Out-Law News | 22 Oct 2014 | 5:18 pm | 2 min. read
A proposed amendment to the Pension Schemes Bill, which is currently before the UK parliament, would create a new criminal offence of "falsely claiming to be giving pensions guidance under Treasury arrangements" if adopted. The government has also proposed that those providers it designates to give guidance be held liable for any loss suffered by pension scheme members if they did not comply with regulatory standards set by the Financial Conduct Authority (FCA).
"The government has recognised the fact that a fraudster could claim to be authorised to give pension savers guidance under the arrangements set up by the Treasury," said pensions expert Simon Tyler of Pinsent Masons, the law firm behind Out-Law.com. "Even though pension trustees and providers would be obliged to inform pension savers where to find the guidance, a fraudster could approach savers and claim to be a designated provider. Those fraudsters risk imprisonment for up to 51 weeks in England and Wales, which should prove some deterrent."

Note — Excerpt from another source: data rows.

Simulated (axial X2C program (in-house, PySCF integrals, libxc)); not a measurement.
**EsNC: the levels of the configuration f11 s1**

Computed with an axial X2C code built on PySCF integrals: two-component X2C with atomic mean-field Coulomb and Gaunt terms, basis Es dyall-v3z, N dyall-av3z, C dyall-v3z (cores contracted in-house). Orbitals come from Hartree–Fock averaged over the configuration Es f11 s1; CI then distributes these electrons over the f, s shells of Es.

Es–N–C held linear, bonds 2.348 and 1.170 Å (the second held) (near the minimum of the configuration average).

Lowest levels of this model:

"In addition, the government is doing its best to ensure that guidance providers meet FCA standards. Pension savers will have the right to bring a claim for any loss. This potential liability, combined with the FCA's role, should help to ensure the guidance meets the standards," he said.
The amendments will be considered at a meeting of the committee of MPs appointed to scrutinise the bill on 28 October.
From April 2015, members of defined contribution (DC) pension schemes will have more freedom to access their pension savings in any way that they wish from the age of 55, without facing heavy tax penalties or necessarily having to buy an annuity. This new freedom is to be backed by a right to guaranteed free and impartial guidance at the point of retirement.
Last week the government appointed Citizens Advice Bureau as providers of face to face guidance, and the Pensions Advisory Service to provide telephone guidance. It is also developing a website to provide online guidance. The guidance will be tailored and personalised, but will not recommend specific steps, products or providers in the same way as regulated financial advice. The guidance services will be funded by a levy on the financial services industry.
The FCA will be given the power to set the minimum standards to be followed when guidance is provided, but will not formally regulate designated providers. A consultation on what the regulator expects to see from designated providers closed last month. Earlier this week David Geale, the FCA's director of policy, told the committee of MPs that the purpose of the guidance would be to ensure that savers "walk away from that conversation knowing where to go next and what to do next", which could include seeking regulated advice if necessary.
"Our role ... will be to make sure that firms of delivery partners stick to the framework of the guidance guarantee; so they stick within that framework of just explaining to people the options available to them and the potential implications of those options, referring them to advice where needed," he told the committee. "Then our role is to monitor that, so we are developing our monitoring strategy for how we will work with the delivery partners to ensure compliance with those standards and that they do not stray into advice."
The FCA had received around 150 responses to its consultation on standards, and would publish the final standards later this year, he said.